I’ve had a few people ask me about how to become a freelance writer or editor so I thought I’d pull together some of things I learned while I was full-time freelance. I recently took a full-time job that was extended to me from one of my clients so this website is evolving in a more personal direction. But still, the topic comes up frequently: How did you do it?

I don’t mean to brag but in less than two years I completely replaced my full-time income with freelance income. I know that sounds like an infomercial. But the answer to how I did it is that I was lucky and I hustled like crazy. It’s important to make that clear off the top: luck has a lot to do with it. And the generosity of your friends, former co-workers and even acquaintances can make a big difference.

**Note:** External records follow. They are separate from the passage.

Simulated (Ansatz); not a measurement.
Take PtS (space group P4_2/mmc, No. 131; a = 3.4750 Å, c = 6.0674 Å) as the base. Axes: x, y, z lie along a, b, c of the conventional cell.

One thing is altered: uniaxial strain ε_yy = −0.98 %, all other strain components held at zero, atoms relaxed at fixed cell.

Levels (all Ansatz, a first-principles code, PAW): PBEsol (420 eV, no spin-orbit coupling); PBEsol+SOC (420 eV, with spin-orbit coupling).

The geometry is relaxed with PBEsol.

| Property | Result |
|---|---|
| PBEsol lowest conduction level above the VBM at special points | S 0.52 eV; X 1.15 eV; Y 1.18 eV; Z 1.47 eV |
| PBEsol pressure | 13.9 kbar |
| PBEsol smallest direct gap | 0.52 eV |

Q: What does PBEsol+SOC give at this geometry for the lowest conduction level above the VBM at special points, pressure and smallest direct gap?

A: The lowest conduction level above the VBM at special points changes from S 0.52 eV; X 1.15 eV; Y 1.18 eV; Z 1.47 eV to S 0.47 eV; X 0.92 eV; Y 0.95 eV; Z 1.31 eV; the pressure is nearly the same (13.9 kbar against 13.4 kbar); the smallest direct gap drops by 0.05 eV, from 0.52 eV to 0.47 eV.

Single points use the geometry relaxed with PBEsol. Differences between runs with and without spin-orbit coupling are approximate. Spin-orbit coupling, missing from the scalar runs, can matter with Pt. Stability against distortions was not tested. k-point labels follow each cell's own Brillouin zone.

So I started by getting laid off from a place I was miserable at anyway. And, after going out on several job interviews and finding myself unhappy with the prospects, I took matters into my owns.

Here are the basics:

  • Shake the trees! Tell everybody who might be in a position to hire you or know somebody who might hire you that you are available for work. My husband asked a friend I was too embarrassed to ask if she knew of anything and she hooked me up with her company (who I now work for). It turns out they did need a freelance editor who could turn things around quickly with minimal supervision. So I started out there. Once I realized the hourly pay for freelance editing was reasonably attractive I started seeking more clients. I learned to network and talk to people in ways I never had before.
  • Learn to network. And then wait. I told everybody at parties I was a freelance editor. I was all over social media as a freelance editor. That taught me that laying the groundwork for this takes a great deal of time. A friend of a friend took my card, I friended her on Facebook, and I never bothered her about work again. But six months later she sent me an email asking if I was interested in working with her company and she kept me busy the entire summer with work. Lots of the groundwork I laid never paid off (for example, I’ve been approved as a line editor at Harlequin for over a year but they never sent me a single project) but the ones that did made it worth it.
  • Act like a business even if you don’t feel like one yet. I had business cards made. I used www.vistaprint.com because it was cheap but I can tell you the cards were quite nice! <–not an advertisement.
  • Utilize social media strategically. I’m not great at Twitter. I’ve gotten friendly queries via Facebook. But LinkedIn gave me one of my best paying and nicest clients. Join relevant groups on LinkedIn and then actually skim those groups. Know yourself and pick the social media platform that best suits you.
  • Befriend freelance pros. A friend of a friend invited me out for drinks and told me all about her freelance life and how she managed it. And she said that she loved to tell people how feasible freelance is as a full-time gig. And she was right. Sharing knowledge is something many freelance pros like to do (clearly) and the ones who are confident in their careers very often deliver leads to newbies.
  • Join associations. I joined the Editorial Freelancers Association. It was a bit pricey but they delivered real job leads regularly. They also have a supportive e-mail group that is always ready to help with any questions.
  • Be a great vendor. When you get a client? Always put them first on your list. Always make their deadlines and always deliver your work with a smile. Be pleasant and accommodating. They have plenty of options. And you want to be sure you leave a positive feeling with them in every interaction, particularly when you are establishing your relationship. And make no mistake: It’s a relationship business. 
  • Aim high. Give yourself a living wage. You have overhead, even if you don’t understand what it is yet. You have to pay for the internet and electricity to do business. You need health care. You need to pay for food for yourself and maybe a family. Don’t leave yourself impoverished. Aiming high also means aiming for great clients–ones who pay without hassle, provide a steady stream of work, and are pleasant to deal with. You should always be looking out for better clients, great projects, and a good wage. If you’re not getting it from your current clients? You need to reassess and weed some out so you can get the most from your freelance life.